10. The vehicle as claimed in claim 2, wherein the engine and the CVT are transverse.

11. The vehicle as claimed in claim 2, wherein an exit port of the heat shielding air funnel is configured to direct CVT exhaust air generally toward a rear of the vehicle at a distal end of the second section.

12. The vehicle as claimed in claim 2, wherein an exit port of the heat shielding air funnel is configured to direct CVT exhaust air generally toward the muffler.

13. The vehicle as claimed in claim 12, wherein the second section includes an element proximate to a distal end of the second section, the element configured to split airflow emitted from the flow path into at least a first part and a second part.

14. The vehicle as claimed in claim 13, wherein the second section is configured to direct the first part of the airflow toward a first portion of the muffler and to direct the second part of the airflow toward a second portion of the muffler.

15. The vehicle as claimed in claim 13, wherein the second section is configured to direct the first part of the airflow toward the muffler and to direct the second part of the airflow toward another component of the vehicle.

16. The vehicle as claimed in claim 2, wherein the muffler extends laterally such that air flows in the muffler generally in a lateral direction of the vehicle.

17. The vehicle as claimed in claim 2, wherein the muffler outputs air flow on a side of the muffler.

18. The vehicle as claimed in claim 2, wherein the muffler outputs air flow toward a rear of the vehicle.

19. The vehicle as claimed in claim 2, wherein the heat shielding air funnel is configured to create a turbulent flow around at least part of the engine exhaust conduit to manage temperature of the engine exhaust conduit.
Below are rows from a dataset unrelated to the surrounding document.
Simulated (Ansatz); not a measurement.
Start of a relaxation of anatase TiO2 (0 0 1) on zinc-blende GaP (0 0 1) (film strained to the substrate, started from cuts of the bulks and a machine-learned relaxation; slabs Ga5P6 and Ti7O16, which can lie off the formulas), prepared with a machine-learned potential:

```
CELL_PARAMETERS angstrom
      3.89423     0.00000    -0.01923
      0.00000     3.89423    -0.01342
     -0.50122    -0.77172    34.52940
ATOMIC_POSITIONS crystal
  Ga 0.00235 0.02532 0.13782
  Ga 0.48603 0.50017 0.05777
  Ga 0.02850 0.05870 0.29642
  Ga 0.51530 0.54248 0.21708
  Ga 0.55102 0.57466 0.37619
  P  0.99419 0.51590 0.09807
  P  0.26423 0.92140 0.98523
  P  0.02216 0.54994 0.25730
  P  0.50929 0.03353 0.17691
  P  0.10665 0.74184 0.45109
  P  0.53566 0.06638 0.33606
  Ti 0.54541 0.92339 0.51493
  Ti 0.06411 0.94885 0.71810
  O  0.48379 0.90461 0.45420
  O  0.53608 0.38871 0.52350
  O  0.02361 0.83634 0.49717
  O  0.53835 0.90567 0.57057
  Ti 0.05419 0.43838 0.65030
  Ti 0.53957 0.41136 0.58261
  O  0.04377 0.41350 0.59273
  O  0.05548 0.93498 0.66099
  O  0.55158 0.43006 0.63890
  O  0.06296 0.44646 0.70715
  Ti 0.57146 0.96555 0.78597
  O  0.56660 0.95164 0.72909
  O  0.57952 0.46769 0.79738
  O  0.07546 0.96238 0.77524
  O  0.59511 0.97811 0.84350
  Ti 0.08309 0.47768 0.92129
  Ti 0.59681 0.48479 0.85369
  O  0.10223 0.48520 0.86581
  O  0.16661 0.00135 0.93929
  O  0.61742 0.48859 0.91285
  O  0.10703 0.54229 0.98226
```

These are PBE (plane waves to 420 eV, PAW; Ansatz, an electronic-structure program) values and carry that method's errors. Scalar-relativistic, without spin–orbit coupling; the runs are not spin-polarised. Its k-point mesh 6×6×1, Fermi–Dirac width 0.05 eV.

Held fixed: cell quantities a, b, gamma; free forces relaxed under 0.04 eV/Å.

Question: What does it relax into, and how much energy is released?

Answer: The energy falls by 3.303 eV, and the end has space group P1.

20. A vehicle with a powertrain having a periphery and including an engine and a transmission, the vehicle comprising: a plurality of exhaust ports; a plurality of exhaust locations along the periphery, each location being where exhaust conduits of the engine and the transmission each intersect the periphery to direct exhaust gases outside of an area occupied by the powertrain; and the number of exhaust ports is greater than the number of exhaust locations.

Description

BRIEF DESCRIPTION OF THE DRAWINGS

[0042] Having thus generally described the nature of the invention, reference will now be made to the accompanying drawings, showing by way of illustration example embodiments thereof and in which:

[0043] FIG. 1 is a perspective view of a side-by-side all terrain vehicle within which an embodiment of a heat shielding air funnel may be found;

[0044] FIG. 2 is a partial view of a rear engine compartment of the vehicle shown in FIG. 1 with the cargo bed and heat plates removed and within which a generalized schematic the heat shielding air funnel is illustrated;

[0045] FIG. 3 is a top view of an engine block for the vehicle of FIG. 1 within which the embodiment of the heat shielding air funnel is illustrated;

[0046] FIG. 4 is a side perspective view of the embodiment of the heat shielding air funnel is shown with an associated muffler exhaust portion;

[0047] FIG. 5 is a top perspective view of the embodiment of the heat shielding air funnel as shown in FIG. 4;

[0048] FIG. 6 is an end view taken from the cross section B-B in FIG. 5;

[0049] FIG. 7 is an end view taken from the cross section A-A in FIG. 4;

[0050] FIG. 8 is a close-up view of a portion of the heat shielding air funnel;

[0051] FIG. 9 is rear view of another embodiment of the heat shielding air funnel within an engine having a single exhaust CVT; and

[0052] FIG. 10 is side perspective view the embodiment shown in FIG. 9.

DETAILED DESCRIPTION

[0053] With regard to FIG. 1, there is illustrated a perspective view of a side-by-side vehicle (SSV) 100 for typical all terrain use and within which an embodiment of a heat shielding air funnel is intended to be used. The SSV 100 includes a frame 125 and an occupant compartment 120 where a driver and passenger(s) are normally located during use. The engine compartment 110 (hidden from view) is typically located adjacent to passenger compartment 120 and beneath the cargo bed 111. The SSV 100 comprises ground-engaging members to support the vehicle on the ground and engage the ground for traction of the SSV 100. In particular, the ground-engaging members 100 may comprise all-terrain tires 101, 102, 103 (fourth hidden from view) which, in some cases, may be located at extreme corners of the SSV 100 for stability. The all-terrain tires are suspended from front and rear portions of the frame 125 via front and rear suspension assemblies (front driver's side assembly 127 is visible though others are hidden from view).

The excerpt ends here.